Tributes poured in from across the sporting world for Nelson Mandela, who died aged 95 on Thursday, including from the International Olympic Committee, football governing body FIFA and a moving valediction from former boxer Muhammad Ali.
The heavyweight great said he was "deeply saddened" by the death of the former South Africa president, who had inspired everyone to break barriers and reach for the impossible.
"He made us realise, we are our brother's keeper and that our brothers come in all colors," Ali said in a statement.
"He taught us forgiveness on a grand scale. His was a spirit born free, destined to soar above the rainbows. Today his spirit is soaring through the heavens. He is now forever free."
South African rugby also paid its respects to the "miracle" performed by Mandela in uniting his country, partly through his embrace of the Springbok rugby team at the 1995 World Cup.
The Nobel Peace Prize winner won over many whites when he donned the jersey of South Africa's national rugby team - once a symbol of white supremacy - at the rugby World Cup final in Johannesburg's Ellis Park stadium.
"All of our lives are poorer today at the extinguishing of the great beacon of light and hope that led the way for our country through the transition to democracy," Oregan Hoskins, President of the South African Rugby Union, said in a statement.
"'Madiba' was a great man of vision, determination and integrity who performed a miracle that amazed the world as much as it amazed his fellow countrymen.
"Through his extraordinarily vision, he was able to use the 1995 Rugby World Cup as an instrument to help promote nation building just one year after South Africa's historic first democratic election.

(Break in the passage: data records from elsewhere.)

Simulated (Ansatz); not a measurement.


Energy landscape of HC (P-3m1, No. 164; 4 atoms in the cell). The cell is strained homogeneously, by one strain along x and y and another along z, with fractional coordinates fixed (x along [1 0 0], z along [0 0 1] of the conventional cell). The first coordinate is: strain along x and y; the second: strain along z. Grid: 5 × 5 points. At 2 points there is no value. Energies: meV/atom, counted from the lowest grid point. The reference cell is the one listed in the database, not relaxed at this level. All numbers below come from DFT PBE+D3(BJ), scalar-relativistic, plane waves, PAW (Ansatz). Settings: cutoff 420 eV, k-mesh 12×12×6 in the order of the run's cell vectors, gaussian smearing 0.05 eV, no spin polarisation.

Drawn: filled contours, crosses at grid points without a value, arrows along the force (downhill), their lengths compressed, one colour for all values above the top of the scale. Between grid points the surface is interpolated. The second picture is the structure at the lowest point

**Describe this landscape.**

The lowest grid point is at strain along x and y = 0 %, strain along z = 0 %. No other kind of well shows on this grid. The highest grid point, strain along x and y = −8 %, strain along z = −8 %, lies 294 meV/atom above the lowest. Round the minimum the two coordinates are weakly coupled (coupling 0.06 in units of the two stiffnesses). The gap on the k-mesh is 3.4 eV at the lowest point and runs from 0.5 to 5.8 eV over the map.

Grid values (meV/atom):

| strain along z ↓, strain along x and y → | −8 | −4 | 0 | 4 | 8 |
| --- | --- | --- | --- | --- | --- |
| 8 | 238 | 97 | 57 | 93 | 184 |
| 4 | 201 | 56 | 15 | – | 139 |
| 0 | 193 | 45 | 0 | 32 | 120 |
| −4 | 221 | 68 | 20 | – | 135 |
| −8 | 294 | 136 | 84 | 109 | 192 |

"Mr Mandela was also instrumental in retaining the Springbok as the emblem for our national team at a time when a chorus of voices advocated a change of the symbol, for various reasons. It was an act of reconciliation and generosity of spirit which no one could have expected."
As news of Mandela's death spread around the world, the first of what are likely to be many gestures of respect took place at sporting events on Friday.
A minute's silence was observed before the start of the second day of the second Ashes test between Australia and England at Adelaide Oval and at the first test between New Zealand and West Indies in Dunedin.